As Mobile Service scaled, dealerships needed a way to manage growing fleets of service vans and define where each van could operate. Without a centralized, visual interface, assigning vans to coverage areas was manual, inconsistent, and prone to overlap or service gaps. Advisors also lacked visibility into where technicians were at any given moment — making routing and rescheduling a constant challenge.
As the senior product designer, I partnered closely with strategy, stakeholders, and our development team in India to guide the project end-to-end. I created and presented a vision deck that secured stakeholder buy-in for a net-new map feature, ultimately influencing its inclusion in the 2025 product roadmap.
Working within Pega’s platform limitations and cross-time-zone collaboration challenges, I focused on designing solutions and collaborated with dev to come up with hi-fidelity comps that were both technically feasible and impactful for dealers while meeting tight deadlines.
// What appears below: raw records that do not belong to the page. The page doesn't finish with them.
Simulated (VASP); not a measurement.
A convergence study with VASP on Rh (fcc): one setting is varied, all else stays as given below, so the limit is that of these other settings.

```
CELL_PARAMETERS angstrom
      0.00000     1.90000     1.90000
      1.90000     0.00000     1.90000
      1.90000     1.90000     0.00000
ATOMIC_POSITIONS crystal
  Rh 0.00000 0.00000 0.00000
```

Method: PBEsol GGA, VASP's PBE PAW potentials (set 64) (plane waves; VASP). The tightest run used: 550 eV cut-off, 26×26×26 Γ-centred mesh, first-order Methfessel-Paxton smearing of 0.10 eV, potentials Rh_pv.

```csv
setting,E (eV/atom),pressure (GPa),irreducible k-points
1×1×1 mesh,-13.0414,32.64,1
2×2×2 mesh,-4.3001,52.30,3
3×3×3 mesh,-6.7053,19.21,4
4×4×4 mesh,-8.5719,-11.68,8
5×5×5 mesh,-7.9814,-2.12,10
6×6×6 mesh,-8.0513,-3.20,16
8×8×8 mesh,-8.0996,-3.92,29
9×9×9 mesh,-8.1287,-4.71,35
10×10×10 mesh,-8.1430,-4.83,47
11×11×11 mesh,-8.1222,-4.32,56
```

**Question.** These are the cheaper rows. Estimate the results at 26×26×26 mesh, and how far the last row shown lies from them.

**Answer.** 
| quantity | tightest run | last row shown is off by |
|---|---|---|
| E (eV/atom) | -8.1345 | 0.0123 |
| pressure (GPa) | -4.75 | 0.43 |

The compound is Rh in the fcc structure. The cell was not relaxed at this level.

We introduced a net-new map view that allowed dealerships to visually draw geofences and assign them to specific service vans, helping organize territories with clarity and flexibility. Layered with real-time technician location tracking, this feature empowered advisors to make faster decisions, reduce overlap, and optimize technician coverage across their service areas.
Deliver
2.3m
experiences with 4,300 Mobile Service Units on the road
Launch
513
dealers by the end of the year
Above
2.15+
Mobile Service Reservations per Van per Day, exceeding the national average
Secured alignment that a map feature was critical to meeting KPIs and business goals. This included pushing back on initial pressure to jump straight into development, and instead convincing stakeholders that user testing was necessary to validate assumptions before investing engineering effort.
Conducted four dealer usability tests with lo-fi map views, drawing competitive benchmarking from Strava, Lyft, and BizzyCar. These sessions simulated real scheduling scenarios to uncover how advisors assign and manage mobile service vans.
Dealer feedback confirmed the need for clarity and flexibility when assigning technicians. These insights shaped high-fidelity designs, ensuring the geofence solution directly supported advisor decision-making.
For early testing, I created lo-fi map views that focused on layout and functionality while keeping the interface simple. I made the conscious decision to keep these comps in color, as it was essential for dealers to quickly read and comprehend the data on the map. Color coding helped differentiate technicians, routes, and coverage areas, making it easier to simulate real-world scheduling scenarios.
This approach ensured that feedback captured both usability and the effectiveness of visual cues, which informed the next stage of high-fidelity design. It also reinforced stakeholder confidence that our testing would generate actionable insights before committing engineering resources.
One of the challenges I faced as a designer was our Pega development system being inflexible when it came to designing custom components. This meant we couldn’t immediately deliver the route optimization feature dealers strongly requested during testing.
Collaborating with product and engineering, we prioritized releasing an MVP that focused on clarity and usability, while continuing to explore technical pathways for optimization. This feature remains a key item under consideration for future iterations, and I’ve documented dealer feedback to ensure their needs are represented as we evolve the solution.
Dealer feedback reinforced the importance of designing for real-world workflows, not assumptions. Keeping adoption top-of-mind helped guide design decisions throughout the project.
Platform limitations required pivoting features like route optimization. Collaborating closely with product and engineering allowed us to deliver an MVP while documenting enhancements for future iterations.
The GeoFence feature continues to evolve. Next steps include exploring technical solutions for optimization, expanding usability testing, and measuring adoption and efficiency once the feature is live.